Rhiannon Giddens is a flame-keeper. At any given moment, she is keeping history alive. Music alive. Stories alive. Authenticity alive. But she does all this in a way that bridges academic prestige with pop culture sensibilities. After all, she earned a Pulitzer Prize and has been featured prominently on Beyoncé songs. Who does that?
VICE caught up with the Grammy Award-winning musician to learn about the instrument she loves: the banjo. And to get a little bit of background on Giddens’ inaugural Biscuits & Banjos festival, set for April 25-27 in Durham, North Carolina. But never one to stick to just one goal, Giddens also has a new album set for release this year.
That new record, What Did The Blackbird Say to the Crow, is a collaborative effort with artist Justin Robinson set to drop on April 18. Originally released in 1939 by western North Carolina string band The Carolina Playboys, Giddens and Robinson’s version of the work was recorded at the historic former plantation Mill Prong House & Preservation in Red Springs, NC.
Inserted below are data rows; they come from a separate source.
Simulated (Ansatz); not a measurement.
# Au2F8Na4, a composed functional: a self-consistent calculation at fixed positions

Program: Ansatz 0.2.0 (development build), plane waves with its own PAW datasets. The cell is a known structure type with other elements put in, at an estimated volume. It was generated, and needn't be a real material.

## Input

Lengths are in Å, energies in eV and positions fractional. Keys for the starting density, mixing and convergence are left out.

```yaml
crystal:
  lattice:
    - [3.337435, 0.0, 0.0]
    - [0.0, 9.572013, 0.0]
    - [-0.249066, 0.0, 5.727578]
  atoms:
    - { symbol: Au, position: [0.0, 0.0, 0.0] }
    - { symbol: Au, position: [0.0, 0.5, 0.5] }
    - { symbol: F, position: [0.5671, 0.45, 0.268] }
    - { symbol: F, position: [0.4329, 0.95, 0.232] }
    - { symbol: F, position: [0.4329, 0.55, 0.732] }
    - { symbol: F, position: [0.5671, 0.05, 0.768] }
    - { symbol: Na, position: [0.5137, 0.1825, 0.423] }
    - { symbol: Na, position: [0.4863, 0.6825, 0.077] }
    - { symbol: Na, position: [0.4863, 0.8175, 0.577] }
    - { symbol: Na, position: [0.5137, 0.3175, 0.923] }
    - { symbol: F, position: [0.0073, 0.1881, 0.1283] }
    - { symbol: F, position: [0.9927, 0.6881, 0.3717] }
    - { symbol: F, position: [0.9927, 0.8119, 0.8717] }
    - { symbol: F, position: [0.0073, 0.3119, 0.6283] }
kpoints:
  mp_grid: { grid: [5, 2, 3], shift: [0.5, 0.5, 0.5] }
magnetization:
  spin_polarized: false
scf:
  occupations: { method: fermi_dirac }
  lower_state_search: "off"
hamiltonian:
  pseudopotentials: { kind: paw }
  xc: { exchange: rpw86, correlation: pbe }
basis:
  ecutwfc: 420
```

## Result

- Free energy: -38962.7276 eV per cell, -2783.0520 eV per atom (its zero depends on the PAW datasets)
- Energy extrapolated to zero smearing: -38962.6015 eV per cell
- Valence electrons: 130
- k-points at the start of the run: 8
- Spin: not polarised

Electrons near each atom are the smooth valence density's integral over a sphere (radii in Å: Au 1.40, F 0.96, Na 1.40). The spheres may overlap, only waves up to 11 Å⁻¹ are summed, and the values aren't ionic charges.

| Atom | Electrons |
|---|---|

VICE: What was it about the banjo that first spoke to you? What made you want to learn all you could about this instrument?
RHIANNON GIDDENS: Well, I just originally loved the sound of it… I heard the banjo as a bluegrass instrument and it never really spoke to me. I liked it. My uncle’s in a bluegrass band. But it was when I heard the older style –– the claw hammer style, old time style –– that’s when I really fell in love with it. It was the sound first, the sound and the rhythm that drew me in.
VICE: I’m sure you could write a book on this, but what role does the banjo play in both American and global history?
RG: The banjo, I think, is a great reminder of the beauty that comes out of adversity because it is an instrument created by the African Diaspora while in bondage in the Caribbean. So, it’s during the time of the Atlantic slave trade and these people were experiencing horrific conditions in the Caribbean and it was a way for disparate African peoples to draw together because people were coming from all over and they may not have had a shared language or shared religious system or shared culture, although I’m sure there were threads that they did share. And that’s why the banjo became something to draw around.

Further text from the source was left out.